Saturday, July 16, 2011
Beautiful song, not so beautiful play
Johnny, played by the awe-inspiring Mark Rylance, walks with a ferocious limp, the result of an Evel Knievel-like daredevil career, regularly gets drunk, plays loud music, ingests various substances, tells tall tales and is of course a magnet for various town characters, including a dotty professor (bit of a cliche alert here), a marvelously comic Morris dancer and disaffected teenagers, to whom he deals some weed and occasionally boffs (the female ones).
He is, like his poet namesake, "mad, bad and dangerous to know," and a general nuisance to the citizens of Flintock, which is expanding its housing developments and sends the police to evict him. Johnny, hearkening back to the mythical England of King Arthur and Stonehenge, which isn't far from the real Flintock, vows to make a last stand.

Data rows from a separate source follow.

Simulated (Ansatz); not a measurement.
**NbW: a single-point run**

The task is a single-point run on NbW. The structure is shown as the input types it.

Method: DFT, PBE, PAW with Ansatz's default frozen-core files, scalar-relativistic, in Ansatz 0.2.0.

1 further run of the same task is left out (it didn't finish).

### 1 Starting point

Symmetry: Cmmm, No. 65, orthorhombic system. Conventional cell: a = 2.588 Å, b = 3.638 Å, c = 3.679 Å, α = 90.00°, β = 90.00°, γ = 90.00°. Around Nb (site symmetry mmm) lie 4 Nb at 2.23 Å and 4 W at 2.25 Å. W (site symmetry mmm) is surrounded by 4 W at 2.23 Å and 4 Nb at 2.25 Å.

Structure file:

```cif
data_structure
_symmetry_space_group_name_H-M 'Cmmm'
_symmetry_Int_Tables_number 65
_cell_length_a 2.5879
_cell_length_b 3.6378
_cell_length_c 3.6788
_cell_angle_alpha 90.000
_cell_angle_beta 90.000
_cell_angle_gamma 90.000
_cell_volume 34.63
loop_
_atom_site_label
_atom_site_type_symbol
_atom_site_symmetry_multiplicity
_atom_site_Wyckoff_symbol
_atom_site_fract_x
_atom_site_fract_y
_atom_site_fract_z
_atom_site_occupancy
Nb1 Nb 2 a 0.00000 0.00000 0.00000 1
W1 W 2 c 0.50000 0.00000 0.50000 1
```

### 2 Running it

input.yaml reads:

Rylance, who won the Tony Award for best actor in a play, opens his giant steamer trunk of acting skills - there is a physical sequence at the beginning of the play that is nearly a Dance of One Who Is Hung Over - and almost made this viewer care about a man who is actually rather a creep. (To digress for a moment, I wasn't quite as hot under the collar as the Times' Brantley, who said we would respond with "glassy-eyed rapture" to Rylance's performance. I can get more wound up about theater than anybody, but at that point, felt like responding, "dude, it's just a play.")
I also have to muse at the conceit of male writers who seem to think attractive women are just dying to go to bed with dirty men. This phenomenon occurred also in the film "Crazy Heart," where lovely Maggie Gyllenhaal gets into it with Jeff Bridges' chain-smoking, drinking, sweaty, beer-bellied country singer. Sheesh, I'd at least ask him to take a shower and brush his teeth. But this is fantasy, isn't it!?
Back to Jerusalem, a two-hour play wandering around a three-hour evening. It's hard for an American to realize how potent the song by Charles Parry, set to a poem by William Blake, is for Britons. It evokes the England of St. George and the dragon - but is that England really now in the hands of Johnny Byron, who is hardly an attractive free spirit but who has abandoned a young son and has no problem screwing a 15-year-old girl. Her relatives come looking for satisfaction. As a parent of a 14-year-old girl, I can't condone what they do, but I can't see Byron as a hero, either.
And if he isn't a hero - if this is who now represents the "green and pleasant land" - then Butterworth is making a very dark comment on contemporary England, indeed.